But our statute leaves no room for doubtful disputation. With the fall of the fraudulent assignment preferences fall, and the entire estate is to be equitably administered for the benefit of creditors, the only priority recognized being that awarded by the law to those by whose instrumentality the assignment was overthrown.

We affirm the decree appealed from in so far as it declares the assignment void, and in so far as it maintains the priorities of the creditors of the assignor who attacked the conveyance as *312fraudulent. We reverse in so far as the decree establishes any priorities between all other creditors, and in so far as it denied any relief to ti. W. Foote.

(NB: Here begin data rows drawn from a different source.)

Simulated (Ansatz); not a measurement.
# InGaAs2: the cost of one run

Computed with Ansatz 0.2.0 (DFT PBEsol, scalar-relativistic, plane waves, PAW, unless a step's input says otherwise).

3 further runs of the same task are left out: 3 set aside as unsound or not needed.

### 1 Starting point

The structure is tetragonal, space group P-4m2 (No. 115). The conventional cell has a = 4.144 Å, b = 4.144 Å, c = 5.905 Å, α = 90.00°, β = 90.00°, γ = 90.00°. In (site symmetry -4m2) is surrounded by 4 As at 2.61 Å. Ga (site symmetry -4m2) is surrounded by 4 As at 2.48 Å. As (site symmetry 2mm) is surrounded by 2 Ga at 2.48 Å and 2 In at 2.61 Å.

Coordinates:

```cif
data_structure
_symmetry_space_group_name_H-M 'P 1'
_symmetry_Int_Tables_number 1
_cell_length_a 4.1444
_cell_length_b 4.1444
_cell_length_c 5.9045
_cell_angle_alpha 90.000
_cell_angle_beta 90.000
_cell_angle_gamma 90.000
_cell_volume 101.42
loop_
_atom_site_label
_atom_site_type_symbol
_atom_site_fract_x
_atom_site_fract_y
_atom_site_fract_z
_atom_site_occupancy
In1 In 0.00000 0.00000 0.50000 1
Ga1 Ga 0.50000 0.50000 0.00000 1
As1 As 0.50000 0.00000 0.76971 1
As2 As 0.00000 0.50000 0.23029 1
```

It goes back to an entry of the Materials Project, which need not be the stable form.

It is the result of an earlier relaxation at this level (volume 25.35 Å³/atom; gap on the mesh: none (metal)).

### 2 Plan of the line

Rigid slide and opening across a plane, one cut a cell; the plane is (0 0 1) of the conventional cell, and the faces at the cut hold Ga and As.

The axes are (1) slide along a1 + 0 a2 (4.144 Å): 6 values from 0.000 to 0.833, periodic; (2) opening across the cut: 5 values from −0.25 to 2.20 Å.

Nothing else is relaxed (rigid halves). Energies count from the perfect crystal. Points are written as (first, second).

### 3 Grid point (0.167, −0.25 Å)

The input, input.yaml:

So far as we can now see, there was no controversy over the note of November 20, 1893, for $375, which appears in the now vacated assignment as the first preferred debt. As to the other notes given Foote by the assignor, on November 29, 1893, and due respectively in thirty, sixty, ninety days and four months, given in extension of Pruitt’s note to Mrs. Hambrick, as the assignment describes them, there is obscurity. As to Foote’s claims generally, we content ourselves with saying that certainly something is due this creditor, and, on clearer proof in the court below, after our remanding the case, this creditor should be allowed to show exactly what is due him, and for the amount so found to be due, he is entitled to share with all others not entitled to priorities, equally in the distribution of the estate being administered.

Affirmed in part and reversed in part.